If there is an issue with it, please give some example data (as JSON data or a JavaScript code snippet) so I can test it.

Hope this helps!

You can read more about pivot in the guide: https://github.com/data-forge/data-forge-ts/blob/master/docs/guide.md#pivot

GermaVinsmoke commented 4 years ago

In case of Series.sum it is saying Series is not defined. I tried series => series.sum() but it was giving some weird result. I am trying to count the number of oppositions present in this CSV file. I've used the series iteration method which is working but I was thinking if there's any method which can be used instead of iterating the Series.

let query_param = req.params.id
    let series = df.getSeries(query_param)
    let match_count = {}
    for (const i of series) {
        if (match_count.hasOwnProperty(i)) {
            match_count[i]++;
        } else match_count[i] = 1
    }

image

CSV file link

ashleydavis commented 4 years ago

Sorry that should have been dataForge.Series.sum if you don't already have Series imported into your script.

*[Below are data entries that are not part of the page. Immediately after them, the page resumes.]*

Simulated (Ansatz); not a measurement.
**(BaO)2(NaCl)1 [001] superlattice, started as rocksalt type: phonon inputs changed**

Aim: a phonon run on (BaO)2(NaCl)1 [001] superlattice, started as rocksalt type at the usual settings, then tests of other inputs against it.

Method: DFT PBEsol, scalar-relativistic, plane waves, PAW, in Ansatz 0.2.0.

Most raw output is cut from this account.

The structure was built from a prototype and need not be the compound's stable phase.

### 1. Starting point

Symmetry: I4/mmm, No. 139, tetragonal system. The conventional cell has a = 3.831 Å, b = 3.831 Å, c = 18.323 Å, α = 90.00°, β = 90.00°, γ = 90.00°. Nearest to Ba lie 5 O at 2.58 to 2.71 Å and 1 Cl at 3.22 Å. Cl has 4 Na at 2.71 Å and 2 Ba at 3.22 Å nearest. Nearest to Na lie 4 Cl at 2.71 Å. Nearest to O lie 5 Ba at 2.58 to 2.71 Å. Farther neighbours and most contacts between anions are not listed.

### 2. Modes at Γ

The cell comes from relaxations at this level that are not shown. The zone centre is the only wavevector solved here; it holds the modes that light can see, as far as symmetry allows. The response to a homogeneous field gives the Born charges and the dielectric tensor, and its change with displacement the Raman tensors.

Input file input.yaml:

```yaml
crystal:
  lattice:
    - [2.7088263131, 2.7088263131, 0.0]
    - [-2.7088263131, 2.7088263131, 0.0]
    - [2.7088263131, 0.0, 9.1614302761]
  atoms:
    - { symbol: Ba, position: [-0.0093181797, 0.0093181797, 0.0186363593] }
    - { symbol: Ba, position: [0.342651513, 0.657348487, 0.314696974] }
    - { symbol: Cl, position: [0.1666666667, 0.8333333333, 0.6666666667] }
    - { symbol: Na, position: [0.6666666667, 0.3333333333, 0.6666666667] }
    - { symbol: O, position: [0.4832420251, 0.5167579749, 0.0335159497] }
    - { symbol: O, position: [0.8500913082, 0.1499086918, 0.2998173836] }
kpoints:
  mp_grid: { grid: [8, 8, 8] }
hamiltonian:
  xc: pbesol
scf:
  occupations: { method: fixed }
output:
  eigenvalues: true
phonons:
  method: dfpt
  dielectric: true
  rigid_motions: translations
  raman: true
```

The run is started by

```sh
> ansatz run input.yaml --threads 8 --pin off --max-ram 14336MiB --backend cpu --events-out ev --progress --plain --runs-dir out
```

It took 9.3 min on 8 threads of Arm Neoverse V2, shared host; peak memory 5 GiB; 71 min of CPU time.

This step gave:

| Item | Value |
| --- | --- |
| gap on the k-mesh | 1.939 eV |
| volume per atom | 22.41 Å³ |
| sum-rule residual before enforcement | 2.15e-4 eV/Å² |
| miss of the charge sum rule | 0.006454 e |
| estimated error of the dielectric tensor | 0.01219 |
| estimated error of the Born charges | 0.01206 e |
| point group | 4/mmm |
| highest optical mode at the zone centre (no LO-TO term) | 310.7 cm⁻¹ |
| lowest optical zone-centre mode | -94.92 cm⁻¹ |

Can you give me your complete code example data on GitHub? That might make it easier for me to look at.

GermaVinsmoke commented 4 years ago

I'll share the complete code after making a basic structure of the project.

GermaVinsmoke commented 4 years ago

I've sent you the invite for the private repository - (sachin-career-analysis)

ashleydavis commented 4 years ago

Thanks. Having a look at it.

Your instructions for running it aren't quite complete, I had do this this:

npm install --save-dev react-scripts

Before I could run npm run dev.

ashleydavis commented 4 years ago

I have your web app up and running.

Can you please provide instructions on how to reproduce the problem or invoke the problematic code.

Also I'm seeing the following error when running your web app:

image

You might want to fix that issue first just in case it's obscuring the real problem.

ashleydavis commented 4 years ago

I also see the following error in the console after starting your web app:

 ./src/config.js
[1] Module not found: Can't resolve 'firebase/app' in 'C:\temp\sachin-career-analysis\client\src'
[1] Compiling...
[1] Failed to compile.
GermaVinsmoke commented 4 years ago

First of all, thanks a lot sir for finding out the mistakes, I refactored a lot of things today because of that. I removed some modules, shifted Firebase database from client side to server side (because of this i was able to make the repository public). This also reduced the bundle size from 990 Kb to 550 Kb. I also moved the images from client side to express static files hosting. Basically, did a lot of things today.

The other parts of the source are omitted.